The Indian Navy has junked aircraft carrier version of the home-grown Light Combat Aircraft (LCA) Tejas and will look for a foreign made plane as the LCA did not meet the requirements.
Indian Navy Chief Admiral Sunil Lanba announced that the Naval LCA did not meet his force’s requirements and would look for a Foreign-made plane.
The Navy has been given permission by the Defence Ministry to scout global markets for an aircraft carrier-based fighter aircraft for its future requirements. The Naval LCA made its maiden flight in April 2012 and two prototypes are currently undergoing flying as part of the development.
The DRDO and Navy have also created a 'Shore-based Test Facility' for the development of the Naval LCA at the INS Hansa naval air base in Goa and the aircraft had been recently tested there.
"We will seek aircraft elsewhere which can operate on the aircraft carrier," Lanba had announced on Friday.

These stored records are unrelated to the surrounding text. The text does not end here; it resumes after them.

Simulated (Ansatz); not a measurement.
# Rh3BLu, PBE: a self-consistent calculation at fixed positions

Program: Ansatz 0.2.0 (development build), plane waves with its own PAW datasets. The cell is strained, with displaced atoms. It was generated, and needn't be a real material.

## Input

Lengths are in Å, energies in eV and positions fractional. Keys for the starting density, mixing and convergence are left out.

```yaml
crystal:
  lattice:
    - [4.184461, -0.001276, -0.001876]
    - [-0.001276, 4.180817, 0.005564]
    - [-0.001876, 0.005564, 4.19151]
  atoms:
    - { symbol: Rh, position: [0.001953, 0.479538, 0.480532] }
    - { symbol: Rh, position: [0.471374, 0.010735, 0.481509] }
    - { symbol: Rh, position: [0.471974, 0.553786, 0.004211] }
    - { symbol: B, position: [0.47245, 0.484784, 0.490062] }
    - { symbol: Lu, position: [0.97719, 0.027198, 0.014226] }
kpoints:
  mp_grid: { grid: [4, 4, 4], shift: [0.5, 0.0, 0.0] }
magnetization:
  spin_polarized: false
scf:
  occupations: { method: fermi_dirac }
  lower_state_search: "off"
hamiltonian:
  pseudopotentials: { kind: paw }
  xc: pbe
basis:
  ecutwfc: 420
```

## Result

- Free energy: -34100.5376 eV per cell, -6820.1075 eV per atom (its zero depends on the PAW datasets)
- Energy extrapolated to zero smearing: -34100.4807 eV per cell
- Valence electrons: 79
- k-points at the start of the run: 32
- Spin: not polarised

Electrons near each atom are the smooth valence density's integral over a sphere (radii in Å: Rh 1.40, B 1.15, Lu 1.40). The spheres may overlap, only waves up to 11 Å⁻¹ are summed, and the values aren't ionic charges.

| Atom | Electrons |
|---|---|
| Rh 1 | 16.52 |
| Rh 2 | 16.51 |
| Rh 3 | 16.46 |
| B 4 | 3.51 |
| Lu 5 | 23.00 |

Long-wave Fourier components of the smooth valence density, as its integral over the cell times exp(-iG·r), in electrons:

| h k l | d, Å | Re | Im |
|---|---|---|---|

"Despite the Navy junking our project, we would go ahead with developing the Naval LCA as a technology demonstrator. We will use the experience and learning for developing it into a fifth-generation fighter plane," DRDO officials told Mail Today.
The DRDO is already working on the proposed Advanced Medium Combat Aircraft which will have the capabilities and strength of a fifth generation fighter and we would develop a naval variant of the plane using the experience of working on Naval LCA, they said.
THE Navy currently operates Russian MiG-29K fighters from the aircraft carrier INS Vikramaditya and which will also fly from the first Indigenous Aircraft Carrier (IAC) Vikrant once it enters service.
The MiG-29Ks were procured by India with the INS Vikramaditya and it is the only country in the world to operate the aircraft. Its maker Russia also does not use it in its Navy. A second IAC weighing 65,000 tonnes is currently in the design phase and the Navy Chief said that they would soon approach the government for approval. The Navy has also, so far, promised to help DRDO in developing its fifth-generation AMCA aircraft.
The IAF was also earlier reluctant to buy the LCA but due to continuous pressure by Defence Minister Manohar Parrikar, the Air Force agreed to buy around 80 more planes from Hindustan Aeronautics Limited, making it into a success story.